Those of you who follow me on Instagram have probably seen a few snaps of Villa Cavrois appear in my feed. A couple of weeks ago Dieter and I jumped in the car for a day trip to this magnificent Art Deco gem near Lille, France.
It was a sunny and beautiful day, and we were lucky enough to beat the crowds. The beautiful house is so big it is actually registered as a castle, but not like the ones we are used to in Europe. The modern day palace was built by French architect Robert Mallet-Stevens for the family of industrial Paul Cavrois in 1932, but was nearly completely gutted by the end of the last century. The place had been occupied by the German army during world war 2, afterwards it was looted and vandalized, there were trees growing indoors and part of the facade crumbled.

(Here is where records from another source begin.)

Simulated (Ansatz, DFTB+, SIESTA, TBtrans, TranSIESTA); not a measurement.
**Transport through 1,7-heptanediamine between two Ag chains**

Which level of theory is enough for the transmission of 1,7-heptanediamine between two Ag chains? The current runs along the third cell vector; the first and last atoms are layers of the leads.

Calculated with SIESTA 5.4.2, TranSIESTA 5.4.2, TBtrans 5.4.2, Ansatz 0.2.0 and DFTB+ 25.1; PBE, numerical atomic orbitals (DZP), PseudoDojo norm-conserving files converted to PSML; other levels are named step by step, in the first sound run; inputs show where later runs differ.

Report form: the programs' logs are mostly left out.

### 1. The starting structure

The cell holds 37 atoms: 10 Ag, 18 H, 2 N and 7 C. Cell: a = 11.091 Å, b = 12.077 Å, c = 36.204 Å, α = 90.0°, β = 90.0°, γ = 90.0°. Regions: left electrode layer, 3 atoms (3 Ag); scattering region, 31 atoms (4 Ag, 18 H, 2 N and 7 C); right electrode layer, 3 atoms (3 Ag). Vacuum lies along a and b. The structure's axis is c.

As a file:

Luckily, the French government recognized this property was quite something. In 1990, the villa was registered as a monument, in 2001 it became government property and slowly but surely, renovations began to restore Villa Cavrois to its former glory. It took 13 years an unbelievable amount of research and 23 million euros but last year, Villa Cavrois opened its doors to the public. It now looks exactly the way it did in 1932.
It is amazing to walk into a time capsule like this, where the smallest details are taken into account. The light switches, the chrome accents, even the pattern of the marble, everything was chosen to match the original design in the most accurate way. A highly recommended day trip.